🚀 Universal Business Directory Scraper Framework

A scalable, modular Python framework for scraping business directories worldwide. Built with Playwright for robust automation and designed for easy expansion to new sites.

📁 Project Structure

📦 Business Directory Scraper
├── 🔧 Core Framework Files
│   ├── scraper_framework.py           # Main framework with BaseScraper & configs
│   ├── yellowpages_family_scrapers.py # Template for YellowPages-style sites
│   ├── google_maps_scraper.py         # Google Maps specific scraper
│   └── scrape_final.py               # Original JustDial scraper (standalone)
│
├── 🧪 Demo & Testing Files
│   ├── final_updated_demo.py         # Complete framework demonstration
│   ├── test_updated_selectors.py     # Selector validation & testing
│   └── template_demo.py              # Template pattern demonstration
│
├── 📊 Data & Utilities
│   ├── score_leads.py                # Lead scoring system
│   ├── README.md                     # This documentation
│   └── *.csv                         # Output data files
│
└── 🖼️ Debug Files
    └── *.png                         # Debug screenshots

🎯 Quick Start

1. Install Dependencies

pip install playwright pandas
playwright install chromium

2. Run the Framework Demo

python final_updated_demo.py

3. Test Individual Sites

# Test YellowPages only
python test_updated_selectors.py

# Test original JustDial scraper
python scrape_final.py

🏗️ Framework Architecture

Core Components

1. BaseScraper (Abstract Base Class)

class BaseScraper(ABC):
    def build_search_url(self, query: str, location: str) -> str
    def extract_business_cards(self, page) -> List
    def extract_business_data(self, card, detail_page=None) -> Dict
    def scrape(self, query: str, location: str) -> List[Dict]
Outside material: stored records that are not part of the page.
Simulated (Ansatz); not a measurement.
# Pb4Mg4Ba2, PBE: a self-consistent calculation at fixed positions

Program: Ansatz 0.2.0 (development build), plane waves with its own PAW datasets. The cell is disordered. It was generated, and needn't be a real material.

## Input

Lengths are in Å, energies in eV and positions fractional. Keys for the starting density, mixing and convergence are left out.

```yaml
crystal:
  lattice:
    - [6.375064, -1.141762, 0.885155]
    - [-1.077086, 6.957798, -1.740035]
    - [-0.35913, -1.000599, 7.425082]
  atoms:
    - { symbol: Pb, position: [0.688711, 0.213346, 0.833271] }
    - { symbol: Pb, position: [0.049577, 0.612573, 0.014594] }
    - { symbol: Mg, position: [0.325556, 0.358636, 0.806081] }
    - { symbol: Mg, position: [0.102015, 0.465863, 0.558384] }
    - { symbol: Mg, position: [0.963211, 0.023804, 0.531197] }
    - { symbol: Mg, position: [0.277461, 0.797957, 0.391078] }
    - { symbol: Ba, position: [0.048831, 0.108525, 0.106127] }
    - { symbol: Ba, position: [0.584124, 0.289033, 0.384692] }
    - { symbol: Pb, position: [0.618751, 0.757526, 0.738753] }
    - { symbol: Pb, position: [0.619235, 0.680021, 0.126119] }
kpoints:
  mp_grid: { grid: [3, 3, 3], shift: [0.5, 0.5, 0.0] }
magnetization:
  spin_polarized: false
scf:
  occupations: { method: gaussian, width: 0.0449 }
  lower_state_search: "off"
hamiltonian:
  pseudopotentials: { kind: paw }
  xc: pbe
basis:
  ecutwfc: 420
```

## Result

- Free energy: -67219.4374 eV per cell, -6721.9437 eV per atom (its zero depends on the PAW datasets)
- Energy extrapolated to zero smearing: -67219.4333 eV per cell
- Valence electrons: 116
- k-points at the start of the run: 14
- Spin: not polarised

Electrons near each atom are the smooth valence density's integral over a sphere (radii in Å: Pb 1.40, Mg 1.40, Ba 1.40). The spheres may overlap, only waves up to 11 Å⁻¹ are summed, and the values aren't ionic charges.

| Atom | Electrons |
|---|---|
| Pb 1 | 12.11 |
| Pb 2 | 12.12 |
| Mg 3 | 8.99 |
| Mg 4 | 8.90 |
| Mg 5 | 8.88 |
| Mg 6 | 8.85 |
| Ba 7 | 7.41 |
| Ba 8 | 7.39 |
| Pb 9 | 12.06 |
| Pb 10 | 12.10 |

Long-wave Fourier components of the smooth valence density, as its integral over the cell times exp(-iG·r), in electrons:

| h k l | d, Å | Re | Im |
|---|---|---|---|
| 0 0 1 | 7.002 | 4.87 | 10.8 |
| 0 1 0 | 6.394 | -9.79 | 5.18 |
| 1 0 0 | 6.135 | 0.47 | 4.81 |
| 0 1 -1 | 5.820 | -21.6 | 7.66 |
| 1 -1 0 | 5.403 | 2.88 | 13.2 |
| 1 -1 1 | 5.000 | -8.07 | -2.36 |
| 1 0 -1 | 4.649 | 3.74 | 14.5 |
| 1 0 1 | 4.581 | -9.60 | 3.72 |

2. SiteConfig (Configuration Dataclass)

@dataclass
class SiteConfig:
    name: str
    base_url: str
    search_url_template: str
    selectors: Dict[str, str]
    pagination_type: str
    requires_detail_page: bool = True
    rate_limit: float = 0.5

3. ScraperFactory (Site Creation)

scraper = ScraperFactory.create_scraper('yellowpages_us')
results = scraper.scrape("restaurants", "new york")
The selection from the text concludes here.